Enitan Olusegun Bamidele also known as EOB is Director of programmes, presenter, and broadcaster with Fresh FM, Ibadan, Oyo State.
Bamidele is a native of Lokoja, Kogi State and studied Mass Communication at The Polytechnic Ibadan. In this interview with OLAIDE SOKOYA, he speaks on his journey into broadcasting and what it takes to make it in life.
Memories of early life…
It was very interesting; I grew up in a poor background with two siblings and had five years space between us. I went to Saint Leo’s Catholic primary school two, Orita Challenge, Ibadan. It was called ‘School Olosan’ then. After then, I proceeded to Eyinni High School. When I was about to write my West African Examination Council (WAEC), my father called me and said if I passed or otherwise, I would have to stop my education because he was not buoyant anymore to pay our school fees.
That was when I started looking for a miner job to do. Later, I came across a man who was a gate man at a factory, he accepted me to be helping him and decided to give me half of his salary. Months later, a lady working in that factory heard about it and advised me to see the Managing Director of the factory himself. I met him and he asked me some questions which I answered correctly; he gave me a job and promised to pay four hundred naira monthly. After some months, the company started facing some challenges and later folded up. My father later got me another job and I worked there for five years before I proceeded to higher institution at The Polytechnic Ibadan where I studied mass communication.
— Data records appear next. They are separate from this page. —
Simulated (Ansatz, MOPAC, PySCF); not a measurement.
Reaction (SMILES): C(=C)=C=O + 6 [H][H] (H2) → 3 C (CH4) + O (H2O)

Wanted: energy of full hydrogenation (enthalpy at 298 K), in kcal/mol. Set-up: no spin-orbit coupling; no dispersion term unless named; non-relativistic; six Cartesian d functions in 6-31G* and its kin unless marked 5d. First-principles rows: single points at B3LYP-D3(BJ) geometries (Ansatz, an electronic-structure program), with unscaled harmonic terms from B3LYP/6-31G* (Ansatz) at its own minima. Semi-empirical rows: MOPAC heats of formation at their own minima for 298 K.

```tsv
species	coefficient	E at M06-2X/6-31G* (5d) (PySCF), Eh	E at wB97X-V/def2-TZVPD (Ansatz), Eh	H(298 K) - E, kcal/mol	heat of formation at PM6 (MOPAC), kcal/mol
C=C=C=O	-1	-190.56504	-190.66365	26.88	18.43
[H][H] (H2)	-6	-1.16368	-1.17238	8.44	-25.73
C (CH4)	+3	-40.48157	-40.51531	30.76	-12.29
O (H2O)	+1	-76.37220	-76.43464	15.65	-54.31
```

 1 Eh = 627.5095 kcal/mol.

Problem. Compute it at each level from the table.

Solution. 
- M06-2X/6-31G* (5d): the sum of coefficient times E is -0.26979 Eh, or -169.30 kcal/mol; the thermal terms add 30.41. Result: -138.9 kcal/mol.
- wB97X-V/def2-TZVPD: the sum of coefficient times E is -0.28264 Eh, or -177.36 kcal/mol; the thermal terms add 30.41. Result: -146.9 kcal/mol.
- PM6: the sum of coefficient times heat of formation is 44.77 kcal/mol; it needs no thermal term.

Your journey into broadcasting?
It all started from childhood. My father was a broadcaster. Broadcasting has been my life; even when I was in Polytechnic Ibadan, I joined a drama group. In fact, the very first day I gained admission to the Polytechnic Ibadan, my department was having their ASCOM day. I went there and I gave a presentation. Since then, I became popular and any event happening in the school, the organisers would be looking for me to handle the event and also be the MC.
During my National Diploma, I contested for the post of PRO and I won, based on my popularity. When I went back for my Higher National Diploma, I contested for Student Union Government as PRO and I also won. Later, a lecturer in my department saw my potential and helped me by buying two hours air time at the Ogun State Broadcasting Corporation (OGBC) which was sponsored by the Ibarapa Local Government. He promised to be giving me N30,000 per month which was a lot of money for me then. Later, I went for a year Industrial Attachment at the Broadcasting Corporation of Oyo State (BCOS) and later back to OGBC. When my sponsor wasn’t forthcoming anymore, I started doing shows and MC events to make money.
One day, a friend of mine came to spend three months with me and he propose a project then I got engaged with. After a while, I got to know he was working with Yinka Ayefele. I traced him down his office to collect some money and had a chance to record a demo for Ayefele’s proposed internet radio, which he (Ayefele) liked. I met with him and after a short chat, I was offered a job. That is how ‘Let Talk About It’ programme stated.
It is the grace of God, because my inspiration comes from hi,. When I was anchoring a programme at OGBC then, whenever I got home, my father would penalise me that I wasted an hour without a keynote, which weakened my presentation. One Sunday, as I was scripting for the next programme, my father came in and asked what I was doing, and then he said, “That is why you always waste all the time on your program without a keynote; you should allow God handle it for you and not by yourself.” It was that day he told me about my name ‘Enitan’.
My mother had carried my pregnancy for 15 months and during that period, my father was seriously sick until the day I was given birth to; he became healed from his sickness the very day my mother gave birth to me.
You always talk about your past in Ibadan…
What keeps me going has been God’s grace and his directions over my life, plus late father’s advice.